Friday, February 12, 2010

Rules of the Game

He said he'd repeal Don't Ask, Don't Tell. He said he'd get us out of Iraq. He said he'd close Gitmo in a year. He said he'd change the way government operates. He said lots of things. If you were foolish enough to believe he'd do them, you're probably pretty disappointed these days.

But there was, if you believe in the rule of law, this one bright spot. Khalid Shaikh Mohammed and four others of the alleged 9-11 suspects held at Gitmo were going to get actual criminal trials. In actual federal courtrooms. In New York City. Of course, they'll be show trials with pre-ordained verdicts and the understanding that even if, somehow, the men are acquitted, they'll remain in custody forever. And for the folks where the evidence was weaker so an actual guilty verdict couldn't be guaranteed - well, they'd get a lesser system of justice. But it was something, something Shrub and his people wouldn't have let it happen.

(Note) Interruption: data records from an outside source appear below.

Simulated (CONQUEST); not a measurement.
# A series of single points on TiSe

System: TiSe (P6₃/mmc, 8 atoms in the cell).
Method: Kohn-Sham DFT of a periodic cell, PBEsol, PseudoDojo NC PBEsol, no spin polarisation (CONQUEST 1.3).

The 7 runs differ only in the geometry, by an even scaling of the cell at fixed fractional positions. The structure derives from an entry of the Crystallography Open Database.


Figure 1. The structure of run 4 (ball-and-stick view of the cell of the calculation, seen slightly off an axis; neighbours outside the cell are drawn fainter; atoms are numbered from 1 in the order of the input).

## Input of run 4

See, Eric Holder, who made the announcement basically acknowledged that(1) we're perfectly capable of trying and convicting the bad guys in federal court, in regular trials, with the world watching, and (2) the more we refuse to assure these guys the rights enshrined in the Constitution, the more we actually encourage terrorists, because we're demonstrating that all our big talk of human rights and the rule of law is a sham.

More important (but frankly something nobody in government - and few outside of it - has ever grasped), holding regular criminal trials would demonstrate that these were just ordinary criminals. They weren't demi-gods. They weren't special. Ordinary American justice would serve admirably.

But things turned. The government announced that the trial would take three years. (Why, fergodssake?) And that lower Manhattan would be essentially sealed off all that time. (Why, fergodssake?) So New York rebelled.

And Holder said they'd move the trial.

And now AP reports that they're heading back toward military tribunals because you know, all that justice, that rule of law thing, it's just so messy. And anyway a trial's a trial.
"At the end of the day, wherever this case is tried, in whatever forum, what we have to ensure is that it's done as transparently as possible and with adherence to all the rules," Holder told The Washington Post in an interview published in Friday's editions. "If we do that, I'm not sure the location or even the forum is as important as what the world sees in that proceeding."
Well, sure.

But the military tribunals aren't transparent. And "all the rules" don't apply there.

Look, either we believe in the law or we dont. Either the Constitution means what it says or it doesn't. The fact that there are bad guys out there? As Greenfield observed a couple of months ago, trying Mohammed in a tribunal at Gitmo doesn't protect the mainland.
If the jihadists want to blow up a building to show us what they think of our system, our "freedoms", there are plenty around. We've got a country filled with big building built from Indiana limestone, and even if KSM is tried in a newly built courtroom on the Island of Cuba, they can still blow one up in Nebraska and capture our attention.
But if Mohammed and his cronies are too big for the American system of justice, the system enshrined in the Constitution, if the rule of law can't handle them, well. It might not be that the terrorists win.

But it's certain that the Americans lose.

1 comment:

  1. "But if Mohammed and his cronies are too big for the American system of justice, the system enshrined in the Constitution, if the rule of law can't handle them, well. It might not be that the terrorists win."

    "But it's certain that the Americans lose."

    Jeff, regardng your comments above, they are not "too big" for the Amercian system of justice but isn't the military justice system part of the American system? I would be interested to know why you think, if you do, that these war criminal enemy combatants who are not US Citizens are entitled to the full benefits of a Constitution intended to protect the rights of those who are citizens.

    A military tribunal seems to have worked pretty well at Nuremburg and I suggest that those tried there along Tojo and the other Japanese war criminals got a fair shake and, in the end, exactly what they deserved in the way of punishment. I just don't see that as a loss for America.